UGANDA: Lawyer presents Draft Law to Regulate School Fees, implores MPs to take it up

Lawyer and Human Rights activist Andrew Karamagi; Courtesy Photo

Ugandan Lawyer and human rights activist, Andrew Karamagi, has prepared a draft Bill he says is meant to regulate School Fees and related charges and costs the education service providers in the country impose on learners in the country.

The Bill Supplement, a copy of which is already in print form, seeks to provide for a regulation of tuition, school fees, related charges and costs required by all education service providers that operate under license issued by the Ministry of Education including both government-owned, partially government-owned and private held institutions.

Karamagi’s Bill seeks to establish a coherent payment structure across the country’s learning institutions, eradicate harmful aspects of commercialization of education and reorient education as a social economic imperative that will propel human capital development, which is a strategic development objective.

“Seeing how parents, guardians, & learners are suffering, I’ve prepared a draft Bill for the regulation of tuition, school fees, & related charges. Would like a serious Member of Parliament to adopt & table it. Interested MPs should send me a message. I’ll mail it to you.” Karamagi said.

In the Bill’s justification, Karamagi argues that at present, education in Uganda has, since it’s privatization in 1993/4, steadily become less of a service but a highly commercialized venture.

“This has distorted public and private incentives for a functional education sector, relegated millions of children to derelict Universal Primary and Universal Secondary Education public-funded option better known as “Bonna Bakone” (worthless education), and encouraged the unregulated proliferation of schools, without benchmarks, less so the implementation of curricula, pedagogies, and other standards.” the draft Bill reads in part.

“The Bill will avert the growing challenges of socioeconomic inequality perpetrated by disparate standards and increasingly unaffordable education” it adds.

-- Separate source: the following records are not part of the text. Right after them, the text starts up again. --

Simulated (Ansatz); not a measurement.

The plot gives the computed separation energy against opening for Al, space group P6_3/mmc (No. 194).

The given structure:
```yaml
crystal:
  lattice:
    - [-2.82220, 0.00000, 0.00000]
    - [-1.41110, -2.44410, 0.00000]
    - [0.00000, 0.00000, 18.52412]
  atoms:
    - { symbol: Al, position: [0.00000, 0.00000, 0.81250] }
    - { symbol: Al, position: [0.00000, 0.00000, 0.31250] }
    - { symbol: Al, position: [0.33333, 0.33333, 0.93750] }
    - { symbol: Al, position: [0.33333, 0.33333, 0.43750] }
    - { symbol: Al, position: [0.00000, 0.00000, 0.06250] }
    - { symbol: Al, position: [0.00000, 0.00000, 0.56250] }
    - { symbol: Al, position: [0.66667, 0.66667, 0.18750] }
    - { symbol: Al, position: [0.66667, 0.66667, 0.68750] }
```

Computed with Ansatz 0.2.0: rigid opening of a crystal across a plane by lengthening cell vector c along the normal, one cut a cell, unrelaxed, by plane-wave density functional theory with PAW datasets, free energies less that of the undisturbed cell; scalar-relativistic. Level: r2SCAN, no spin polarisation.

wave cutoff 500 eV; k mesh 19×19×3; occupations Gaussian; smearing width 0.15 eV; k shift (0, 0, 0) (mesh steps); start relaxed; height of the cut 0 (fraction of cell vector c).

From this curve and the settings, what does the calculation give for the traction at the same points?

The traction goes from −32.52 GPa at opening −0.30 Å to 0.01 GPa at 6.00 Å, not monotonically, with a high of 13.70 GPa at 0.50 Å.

He argues, by delimiting the parameters of payments related to learning, the Bill to regulate tuition, school fees, related charges and costs will lay a progressive foundation for holistic, countrywide, and shared human capital development.

The proposed law comes amid public debate on exorbitant school fees and requirements charged by both government and private education institutions in Uganda which points to questions about the affordability and access to the globally-recognized right to education.

As schools in Uganda re-opened for studies on Monday, media reported low turn-up of learners across the country, a trend partly attributed to parents’ failure to meet the required fees and related costs charged by administrators of schools.

Karamagi however says, he is aware his proposed legislation will be fiercely fought by individuals who have interests in the current education sector but he is ready to push it to the end.

“All I need is an assurance that you (the MP) will not sell out. This proposal will be fought hammer and tongs because it threatens a syndicated web of interests.”

“My Bill doesn’t tackle the root cause(s) of the crisis, but it proffers some much-needed reliefs.” Karamagi said.